The Inequality Machine
American wealth inequality has returned to Gilded Age levels. The political system designed to address it has instead accelerated it. Here is what the data actually shows.

The Federal Reserve's Survey of Consumer Finances, published every three years, is the most comprehensive snapshot available of the distribution of American wealth. The most recent edition, released in 2023 with data through 2022, found that the top 1 percent of American households held approximately 31 percent of total household wealth. The bottom 50 percent held approximately 3 percent.
These numbers are striking but perhaps more legible in historical context. In 1989 — the earliest year for which the SCF is available — the top 1 percent held approximately 24 percent of wealth, and the bottom 50 percent held approximately 4 percent. In the thirty-three years since, the top 1 percent's share has increased by seven percentage points; the bottom 50 percent's share has remained essentially flat.

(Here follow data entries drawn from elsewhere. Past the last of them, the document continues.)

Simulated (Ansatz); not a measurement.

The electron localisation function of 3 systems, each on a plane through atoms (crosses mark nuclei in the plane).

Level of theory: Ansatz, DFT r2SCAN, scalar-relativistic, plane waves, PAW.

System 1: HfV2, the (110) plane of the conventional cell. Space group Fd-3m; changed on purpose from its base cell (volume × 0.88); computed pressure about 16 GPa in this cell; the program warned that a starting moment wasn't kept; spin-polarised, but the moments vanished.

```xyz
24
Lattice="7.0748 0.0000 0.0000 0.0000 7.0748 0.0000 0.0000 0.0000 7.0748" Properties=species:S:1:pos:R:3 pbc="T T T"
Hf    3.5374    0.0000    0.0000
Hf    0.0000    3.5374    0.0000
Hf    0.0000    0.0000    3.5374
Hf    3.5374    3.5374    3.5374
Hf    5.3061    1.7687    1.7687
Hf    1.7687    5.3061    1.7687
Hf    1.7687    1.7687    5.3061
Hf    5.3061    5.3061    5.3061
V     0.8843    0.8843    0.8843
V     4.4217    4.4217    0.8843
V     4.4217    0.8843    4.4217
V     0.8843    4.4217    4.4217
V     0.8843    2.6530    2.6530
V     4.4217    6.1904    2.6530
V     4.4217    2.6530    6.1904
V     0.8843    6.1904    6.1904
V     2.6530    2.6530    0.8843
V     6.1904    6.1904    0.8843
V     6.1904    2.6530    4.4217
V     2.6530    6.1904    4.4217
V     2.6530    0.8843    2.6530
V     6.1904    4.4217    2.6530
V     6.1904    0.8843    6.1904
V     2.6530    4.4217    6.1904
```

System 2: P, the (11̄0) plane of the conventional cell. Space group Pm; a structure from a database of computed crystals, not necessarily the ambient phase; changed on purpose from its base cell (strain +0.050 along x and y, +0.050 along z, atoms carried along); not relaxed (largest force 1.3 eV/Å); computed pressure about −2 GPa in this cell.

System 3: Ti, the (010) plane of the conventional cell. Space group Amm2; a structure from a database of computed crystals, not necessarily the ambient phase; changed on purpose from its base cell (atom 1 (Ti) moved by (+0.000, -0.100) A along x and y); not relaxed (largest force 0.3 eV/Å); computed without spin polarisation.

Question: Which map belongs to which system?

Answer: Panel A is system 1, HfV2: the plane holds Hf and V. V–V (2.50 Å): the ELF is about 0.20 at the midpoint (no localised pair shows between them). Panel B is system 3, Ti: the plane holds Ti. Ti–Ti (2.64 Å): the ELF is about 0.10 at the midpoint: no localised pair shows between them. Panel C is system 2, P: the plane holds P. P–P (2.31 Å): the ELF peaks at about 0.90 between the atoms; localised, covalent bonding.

By the measures available for longer historical comparison — estate tax records, tax return data, the work of Thomas Piketty and Emmanuel Saez — US wealth inequality is now at levels comparable to the pre-income-tax era of the early twentieth century. The compression of inequality that occurred between roughly 1930 and 1980 — produced by progressive taxation, union power, and the specific economic conditions of the post-war boom — has been substantially reversed.
Why this happened
The drivers of increasing inequality over the past four decades are multiple and interact in complex ways; no single-cause explanation is adequate.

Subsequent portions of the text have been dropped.